Thursday, April 14, 2011

Squeezebox Update (Internet Radio) Part III

A while back I bought a Logitech "Squeezebox" which is an internet radio. The squeezebox used to retail for over $200 but now you can buy it through Amazon for $144.

This time I bought the radio for my parents because my father said that he was interested in an internet radio. It is funny because I was literally thinking about buying one for a gift for him that day and then when I saw him he had a WSJ article out on internet radio and asked for one. Sometimes I buy people digital gifts that they don't think that they want and it is hit-or-miss but this one was a big hit.

I did not set it up for them to run their own music wirelessly because they keep their music on a common drive (not a PC) and from reading the support materials I realized that the squeezebox can't read these files (unless they are on a live PC). In addition this keeps setup much simpler because I can take out the options for your own music and just concentrate on using it as an internet radio.

I used more of the search features and you can find any radio station by call letters. They are interested in Jazz so I found a couple of the most famous Jazz stations on the Internet and programmed them in. They also have "most popular" radio stations from around the world including Europe which were fun as well. I programmed in some stations including the weather station on the 6 buttons so that they could get right to them but they did figure out how to work the menu to find and save stations as favorites on their own (this allows you to save more than the 6 presets).

I haven't ever read the whole manual and there is lots that I find out by luck on the radio. I didn't realize that if you push the big dial on the front it brings up cool information on the station and many of the more organized stations have calendars of upcoming shows and the like. I need to read the manual except that when I tried previously it was from a few generations of "firmware" ago so the menus had changed significantly and it seemed pointless.

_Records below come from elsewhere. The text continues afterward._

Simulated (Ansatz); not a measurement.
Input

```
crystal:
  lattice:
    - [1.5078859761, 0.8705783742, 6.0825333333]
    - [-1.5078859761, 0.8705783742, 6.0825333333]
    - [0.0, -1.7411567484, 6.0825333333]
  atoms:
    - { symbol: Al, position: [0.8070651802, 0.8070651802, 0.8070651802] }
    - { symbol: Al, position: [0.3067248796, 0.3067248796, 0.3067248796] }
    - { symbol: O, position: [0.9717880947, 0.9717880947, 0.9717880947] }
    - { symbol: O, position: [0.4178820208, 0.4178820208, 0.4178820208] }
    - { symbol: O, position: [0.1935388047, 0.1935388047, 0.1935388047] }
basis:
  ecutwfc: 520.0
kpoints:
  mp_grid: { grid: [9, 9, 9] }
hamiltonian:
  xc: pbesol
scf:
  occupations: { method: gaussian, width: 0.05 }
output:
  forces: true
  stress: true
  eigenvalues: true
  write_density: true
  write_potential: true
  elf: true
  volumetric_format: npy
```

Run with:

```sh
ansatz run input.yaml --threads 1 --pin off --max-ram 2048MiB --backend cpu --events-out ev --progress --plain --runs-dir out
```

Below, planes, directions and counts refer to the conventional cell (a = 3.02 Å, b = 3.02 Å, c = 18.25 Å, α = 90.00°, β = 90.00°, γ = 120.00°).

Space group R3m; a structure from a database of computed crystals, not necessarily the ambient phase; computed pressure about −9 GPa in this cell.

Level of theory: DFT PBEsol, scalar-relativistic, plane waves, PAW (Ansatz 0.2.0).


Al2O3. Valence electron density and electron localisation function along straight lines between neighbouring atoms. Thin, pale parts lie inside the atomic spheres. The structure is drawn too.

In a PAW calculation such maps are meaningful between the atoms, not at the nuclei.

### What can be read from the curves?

The sound from the radio is excellent for such a small package. The sound quality of the stations is pretty good but varies depending on connectivity and the bit rate.

All in all an excellent gift for someone and if you use it just as a radio it is easy to set up and use. Just put it somewhere where you have at least OK wifi coverage, get on your network, set up a squeezebox account (you don't even need to log in to your computer to do this), and go. You also can check for firmware updates even if you don't install the squeezebox control panel on your desktop.